I am working for text search and extraction from pdf using third party dll itextsharp.
I am getting the text on searching but not only that text, the whole text of that page.
I thought to use phrases or chunks so that I can get pre-and post of that text only along with it instead of whole page text. Can anyone suggest me code for phrases or anything else which I can use for it. Thanks!
My code is:
string searchText = null;
string filename = System.AppDomain.CurrentDomain.BaseDirectory;
filename = @"C:\test.pdf";
searchText = textBox.Text.ToString();
List<int> pages = new List<int>();
if (File.Exists(filename))
{
PdfReader pdfReader = new PdfReader(filename);
List<Phrase> PhraseList = new List<Phrase>();
for (int page = 1; page <= pdfReader.NumberOfPages; page++)

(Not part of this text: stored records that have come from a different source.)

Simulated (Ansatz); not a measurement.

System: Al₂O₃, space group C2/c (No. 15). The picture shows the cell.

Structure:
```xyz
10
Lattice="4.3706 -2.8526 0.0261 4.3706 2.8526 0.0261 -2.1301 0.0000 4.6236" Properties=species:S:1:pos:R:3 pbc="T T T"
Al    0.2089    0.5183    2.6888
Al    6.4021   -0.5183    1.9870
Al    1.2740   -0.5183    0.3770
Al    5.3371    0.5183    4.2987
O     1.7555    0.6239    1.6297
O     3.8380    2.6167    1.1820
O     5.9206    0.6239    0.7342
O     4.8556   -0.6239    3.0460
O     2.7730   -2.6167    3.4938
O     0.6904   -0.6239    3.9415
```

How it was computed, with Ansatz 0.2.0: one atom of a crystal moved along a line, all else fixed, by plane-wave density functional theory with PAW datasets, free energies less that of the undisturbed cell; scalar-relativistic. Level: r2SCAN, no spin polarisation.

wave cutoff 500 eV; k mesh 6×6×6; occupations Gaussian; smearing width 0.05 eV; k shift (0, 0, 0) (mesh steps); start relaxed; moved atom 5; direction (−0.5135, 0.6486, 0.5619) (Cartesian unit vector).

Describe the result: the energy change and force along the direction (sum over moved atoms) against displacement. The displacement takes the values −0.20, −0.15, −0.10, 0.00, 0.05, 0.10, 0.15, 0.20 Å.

ITextExtractionStrategy strategy = SimpleTextExtractionStrategy();
string currentPageText = PdfTextExtractor.GetTextFromPage(pdfReader, page, strategy)
if (currentPageText.Contains(searchText))
pages.Add(page);
textBox1.AppendText(PdfTextExtractor.GetTextFromPage(pdfReader, page));
textBox1.Text += pages.ToString();
}
pdfReader.Close();